However, constitutional regimes are constantly evolving and FLRs just happen to be the latest legal ‘technology’ to secure an appropriate balance between constitutional powers. To be sure, that balance can itself be abused by courts, and some fear the slow movement towards ‘juristocracy.’ I don’t think that fear is warranted, because judges are painfully aware of their lack of political legitimacy and do everything to avoid stepping on the toes of political representatives.

This happens even more evidently with international courts that deal with FLRs. The political balance between an international court and local government is always at risk of being upset, so international courts do all it takes to be as cautious as possible. They nevertheless single out cases in which national government are infringing rights. To have such a system of external control is a blessing for national governments. Or it should be seen as such. Unfortunately, national states led by the UK are being very critical of some international courts (in particular of the European Court of Human Rights).

The critique is largely political in the sense that national parties have to be seen to be strong against international institutions because there is a widespread fear of losing sovereignty. The reality is that national countries are indeed struggling to keep a strong international status- Britain in particular. Actual loss of international influence cannot be seen to be acquiesced by submitting to international or regional courts that tell you what is right and what is wrong to do to one’s own citizens.

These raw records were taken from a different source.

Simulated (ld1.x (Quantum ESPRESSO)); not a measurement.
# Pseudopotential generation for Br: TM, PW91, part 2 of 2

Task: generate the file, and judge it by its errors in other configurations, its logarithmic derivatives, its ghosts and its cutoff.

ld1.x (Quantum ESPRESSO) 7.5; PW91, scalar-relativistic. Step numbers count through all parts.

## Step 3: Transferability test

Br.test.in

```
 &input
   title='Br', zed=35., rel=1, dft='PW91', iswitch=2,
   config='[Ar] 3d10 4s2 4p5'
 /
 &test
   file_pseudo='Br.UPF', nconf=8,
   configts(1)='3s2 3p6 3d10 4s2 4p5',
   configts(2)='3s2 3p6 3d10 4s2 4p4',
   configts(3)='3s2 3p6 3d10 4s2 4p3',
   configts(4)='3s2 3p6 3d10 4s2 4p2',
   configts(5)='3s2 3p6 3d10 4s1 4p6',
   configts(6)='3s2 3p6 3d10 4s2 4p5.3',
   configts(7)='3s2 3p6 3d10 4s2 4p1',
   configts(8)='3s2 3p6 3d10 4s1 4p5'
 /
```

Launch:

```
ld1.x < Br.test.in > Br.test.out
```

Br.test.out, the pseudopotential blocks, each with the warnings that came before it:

But all this is just a myth. Regional courts bring minor correctives to bear on already functioning constitutional systems. Britain, for example, has been asked to give more weight to privacy, or to take into account the voice of some prisoners, or to monitor its policy of stop and search. These correctives should be regarded as welcome thinking points and spurs that keep the government awake and responsive to the interests of people on the ground. Moreover, they contribute to create an over-arching space of legal rights that include 48 European countries, thereby creating more stability for everyone rather than less. Of course, such a mega system makes mistakes and can be criticized. But the fact that it exists and that it assists national governments in making decisions that are respectful of basic values that can be accepted across many boundaries is a way of protecting the national state from itself and to police more effectively the stability of the regional system.

To be more objective, one should look at all the cases in which national judges use international and European case law to buttress their own opinions and challenge conventional ways of thinking from outside the national box. A glaring success of the ECHR case law is the US litigation concerning a Texas statute criminalizing homosexuality (Lawrence v Texas, 2005). The US court broke free from its precedent and invalidated the Texas statute because it was incompatible with constitutional values that are shared with a broader civilization. The US Supreme Court went on to cite the precedents of the ECHR and concluded that the right to sexual privacy in this case had to be protected.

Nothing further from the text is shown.